The question quickly arises of whether there is some way to combine the efficiency of RPC

using UDP (just two messages) with the reliability of TCP. The answer is: Almost. It can be

done with an experimental TCP variant called

T/TCP (Transactional TCP), which is described

in RFCs 1379 and 1644.

The central idea here is to modify the standard connection setup sequence slightly to allow the

transfer of data during setup. The T/TCP protocol is illustrated in

Fig. 6-40(b). The client's first

packet contains the

SYN bit, the request itself, and the FIN. In effect it says: I want to

establish a connection, here is the data, and I am done.

When the server gets the request, it looks up or computes the reply, and chooses how to

respond. If the reply fits in one packet, it gives the reply of

Fig. 6-40(b), which says: I

acknowledge your

FIN, here is the answer, and I am done. The client then acknowledges the

server's

FIN and the protocol terminates in three messages.

However, if the result is larger than 1 packet, the server also has the option of not turning on

the

FIN bit, in which case it can send multiple packets before closing its direction.

It is probably worth mentioning that T/TCP is not the only proposed improvement to TCP.

Another proposal is

SCTP (Stream Control Transmission Protocol). Its features include

message boundary preservation, multiple delivery modes (e.g., unordered delivery),

multihoming (backup destinations), and selective acknowledgements (Stewart and Metz,

2001). However, whenever someone proposes changing something that has worked so well for

so long, there is always a huge battle between the ''Users are demanding more features'' and

''If it ain't broken, don't fix it'' camps.

6.6 Performance Issues

Performance issues are very important in computer networks. When hundreds or thousands of

computers are interconnected, complex interactions, with unforeseen consequences, are

common. Frequently, this complexity leads to poor performance and no one knows why. In the

following sections, we will examine many issues related to network performance to see what

kinds of problems exist and what can be done about them.

Unfortunately, understanding network performance is more an art than a science. There is

little underlying theory that is actually of any use in practice. The best we can do is give rules

of thumb gained from hard experience and present examples taken from the real world. We

have intentionally delayed this discussion until we studied the transport layer in TCP in order to

be able to use TCP as an example in various places.

426

The transport layer is not the only place performance issues arise. We saw some of them in

the network layer in the previous chapter. Nevertheless, the network layer tends to be largely

concerned with routing and congestion control. The broader, system-oriented issues tend to be

transport related, so this chapter is an appropriate place to examine them.
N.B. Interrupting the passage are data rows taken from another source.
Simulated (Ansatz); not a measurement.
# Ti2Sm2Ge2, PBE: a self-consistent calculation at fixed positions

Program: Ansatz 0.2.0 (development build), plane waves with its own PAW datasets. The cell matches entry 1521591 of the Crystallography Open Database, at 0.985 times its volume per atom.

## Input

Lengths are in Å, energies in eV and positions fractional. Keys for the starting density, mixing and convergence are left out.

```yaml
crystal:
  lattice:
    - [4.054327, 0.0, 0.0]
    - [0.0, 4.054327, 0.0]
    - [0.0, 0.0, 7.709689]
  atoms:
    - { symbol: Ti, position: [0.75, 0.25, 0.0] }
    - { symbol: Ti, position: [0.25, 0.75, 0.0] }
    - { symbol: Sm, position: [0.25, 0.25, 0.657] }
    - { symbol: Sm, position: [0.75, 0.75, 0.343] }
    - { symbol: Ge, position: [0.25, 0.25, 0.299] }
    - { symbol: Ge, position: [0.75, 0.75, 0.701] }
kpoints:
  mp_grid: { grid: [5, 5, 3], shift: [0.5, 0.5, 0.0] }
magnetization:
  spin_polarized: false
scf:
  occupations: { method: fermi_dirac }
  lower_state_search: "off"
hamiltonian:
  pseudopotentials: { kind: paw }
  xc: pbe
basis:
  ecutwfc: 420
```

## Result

In the next five sections, we will look at five aspects of network performance:

1. Performance problems.

2. Measuring network performance.

3. System design for better performance.

4. Fast TPDU processing.

5. Protocols for future high-performance networks.

As an aside, we need a generic name for the units exchanged by transport entities. The TCP

term, segment, is confusing at best and is never used outside the TCP world in this context.

The ATM terms (CS-PDU, SAR-PDU, and CPCS-PDU) are specific to ATM. Packets clearly refer

to the network layer, and messages belong to the application layer. For lack of a standard

term, we will go back to calling the units exchanged by transport entities TPDUs. When we

mean both TPDU and packet together, we will use packet as the collective term, as in ''The

CPU must be fast enough to process incoming packets in real time.'' By this we mean both the

network layer packet and the TPDU encapsulated in it.

6.6.1 Performance Problems in Computer Networks

Some performance problems, such as congestion, are caused by temporary resource

overloads. If more traffic suddenly arrives at a router than the router can handle, congestion

will build up and performance will suffer. We studied congestion in detail in the previous

chapter.

Performance also degrades when there is a structural resource imbalance. For example, if a

gigabit communication line is attached to a low-end PC, the poor CPU will not be able to

process the incoming packets fast enough and some will be lost. These packets will eventually

be retransmitted, adding delay, wasting bandwidth, and generally reducing performance.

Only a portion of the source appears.